On January 6 of this year, a mob of pro-Trump extremists, prompted by former President Donald Trump's lies that the 2020 election was "stolen" by Democrats, stormed the United States Capitol in a deadly failed insurrection.
Many—including the impeachment managers for Trump's second Senate trial—have noted the rhetoric that inspired the insurrection was broadcast not only by Trump, but by Republican members of Congress who supported him, embracing the lie that the results of the 2020 election were illegitimate.
Democratic Congresswoman Zoe Lofgren of California made waves this past March when her staff compiled a nearly 2,000 page report documenting the public social media posts of Republican lawmakers embracing Trump's election lies and promoting veiled calls for violence.
These lawmakers have disavowed the report and absolved themselves of any accountability for the role their militant rhetoric played in inciting the riots.
Ali Alexander—a chief organizer of the Stop the Steal Movement—said back in January that three GOP congressmen helped him plan the Save America rally, where thousands of Trump supporters gathered to hear then-President Trump and other far-right personalities speak. At Trump's direction, they would march to the Capitol shortly before the riots began.
The video of Alexander admitting this recently resurfaced online.
The Congressmen were Representatives Mo Brooks of Alabama, Andy Biggs of Arizona, and Paul Gosar of Arizona.

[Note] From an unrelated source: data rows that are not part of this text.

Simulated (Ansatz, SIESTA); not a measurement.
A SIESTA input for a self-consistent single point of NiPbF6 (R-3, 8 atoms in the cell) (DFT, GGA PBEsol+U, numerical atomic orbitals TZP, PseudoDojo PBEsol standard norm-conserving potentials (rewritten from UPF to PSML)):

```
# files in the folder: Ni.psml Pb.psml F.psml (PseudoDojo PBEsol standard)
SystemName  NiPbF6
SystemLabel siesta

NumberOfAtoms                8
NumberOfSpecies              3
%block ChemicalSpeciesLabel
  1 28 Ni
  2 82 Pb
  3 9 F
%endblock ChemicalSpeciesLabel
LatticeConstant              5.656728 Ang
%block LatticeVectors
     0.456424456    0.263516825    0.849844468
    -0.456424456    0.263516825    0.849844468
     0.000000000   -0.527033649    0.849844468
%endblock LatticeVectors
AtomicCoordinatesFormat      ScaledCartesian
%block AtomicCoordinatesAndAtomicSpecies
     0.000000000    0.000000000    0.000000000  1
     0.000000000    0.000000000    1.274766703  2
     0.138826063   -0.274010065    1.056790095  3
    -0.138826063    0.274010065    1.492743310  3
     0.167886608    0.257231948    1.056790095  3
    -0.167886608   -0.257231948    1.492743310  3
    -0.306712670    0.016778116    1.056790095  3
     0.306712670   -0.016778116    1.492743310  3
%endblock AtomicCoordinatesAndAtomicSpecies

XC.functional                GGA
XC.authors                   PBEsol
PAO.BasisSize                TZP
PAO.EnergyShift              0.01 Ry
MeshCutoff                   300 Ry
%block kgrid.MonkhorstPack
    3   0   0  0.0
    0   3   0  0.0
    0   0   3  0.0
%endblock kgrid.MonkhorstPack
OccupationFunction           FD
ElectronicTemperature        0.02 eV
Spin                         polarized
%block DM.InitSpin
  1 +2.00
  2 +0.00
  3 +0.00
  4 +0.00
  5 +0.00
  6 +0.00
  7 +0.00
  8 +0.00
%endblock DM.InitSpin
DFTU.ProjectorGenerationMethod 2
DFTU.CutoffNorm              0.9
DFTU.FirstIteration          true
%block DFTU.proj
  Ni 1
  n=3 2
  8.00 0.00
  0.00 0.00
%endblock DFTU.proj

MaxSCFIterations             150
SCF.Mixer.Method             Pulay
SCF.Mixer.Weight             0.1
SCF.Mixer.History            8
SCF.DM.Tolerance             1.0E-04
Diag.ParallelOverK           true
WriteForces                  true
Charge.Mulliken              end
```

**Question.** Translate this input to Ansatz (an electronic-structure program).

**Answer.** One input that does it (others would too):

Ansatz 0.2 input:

Alexander said in the days following the riots:
"We four schemed up of putting maximum pressure on Congress while they were voting."
With news that the FBI reported the Capitol Riots weren't pre-planned on a massive scale, Alexander's January admission unleashed a new wave of reactions.
Social media users inundated the representatives with the receipts.
The House Select Committee is still investigating the origins of the riots.